Comparison of Lucene Analyzers

Journeyman picture Journeyman · Mar 30, 2011 · Viewed 42.2k times · Source

Can someone please explain the difference between the different analyzers within Lucene? I am getting a maxClauseCount exception and I understand that I can avoid this by using a KeywordAnalyzer but I don't want to change from the StandardAnalyzer without understanding the issues surrounding analyzers. Thanks very much.

Answer

ffriend picture ffriend · Mar 30, 2011

In general, any analyzer in Lucene is tokenizer + stemmer + stop-words filter.

Tokenizer splits your text into chunks, and since different analyzers may use different tokenizers, you can get different output token streams, i.e. sequences of chunks of text. For example, KeywordAnalyzer you mentioned doesn't split the text at all and takes all the field as a single token. At the same time, StandardAnalyzer (and most other analyzers) use spaces and punctuation as a split points. For example, for phrase "I am very happy" it will produce list ["i", "am", "very", "happy"] (or something like that). For more information on specific analyzers/tokenizers see its Java Docs.

Stemmers are used to get the base of a word in question. It heavily depends on the language used. For example, for previous phrase in English there will be something like ["i", "be", "veri", "happi"] produced, and for French "Je suis très heureux" some kind of French analyzer (like SnowballAnalyzer, initialized with "French") will produce ["je", "être", "tre", "heur"]. Of course, if you will use analyzer of one language to stem text in another, rules from the other language will be used and stemmer may produce incorrect results. It isn't fail of all the system, but search results then may be less accurate.

KeywordAnalyzer doesn't use any stemmers, it passes all the field unmodified. So, if you are going to search some words in English text, it isn't a good idea to use this analyzer.
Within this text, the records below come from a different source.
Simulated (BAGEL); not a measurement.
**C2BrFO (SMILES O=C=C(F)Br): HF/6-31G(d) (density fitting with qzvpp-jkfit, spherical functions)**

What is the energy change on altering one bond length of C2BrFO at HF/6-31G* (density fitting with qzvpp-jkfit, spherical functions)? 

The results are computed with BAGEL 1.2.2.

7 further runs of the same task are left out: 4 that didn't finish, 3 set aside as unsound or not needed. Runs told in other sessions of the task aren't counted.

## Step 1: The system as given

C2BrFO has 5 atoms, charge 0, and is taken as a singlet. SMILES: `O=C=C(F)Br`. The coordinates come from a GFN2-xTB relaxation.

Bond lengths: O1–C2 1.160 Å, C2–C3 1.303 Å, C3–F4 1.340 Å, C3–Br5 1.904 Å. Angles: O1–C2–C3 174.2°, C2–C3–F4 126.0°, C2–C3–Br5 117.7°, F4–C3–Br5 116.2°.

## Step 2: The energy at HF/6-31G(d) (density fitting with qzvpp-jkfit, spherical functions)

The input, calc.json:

Stop words are the most frequent and almost useless words. Again, it heavily depends on language. For English these words are "a", "the", "I", "be", "have", etc. Stop-words filters remove them from the token stream to lower noise in search results, so finally our phrase "I'm very happy" with StandardAnalyzer will be transformed to list ["veri", "happi"].

And KeywordAnalyzer again does nothing. So, KeywordAnalyzer is used for things like ID or phone numbers, but not for usual text.

And as for your maxClauseCount exception, I believe you get it on searching. In this case most probably it is because of too complex search query. Try to split it to several queries or use more low level functions.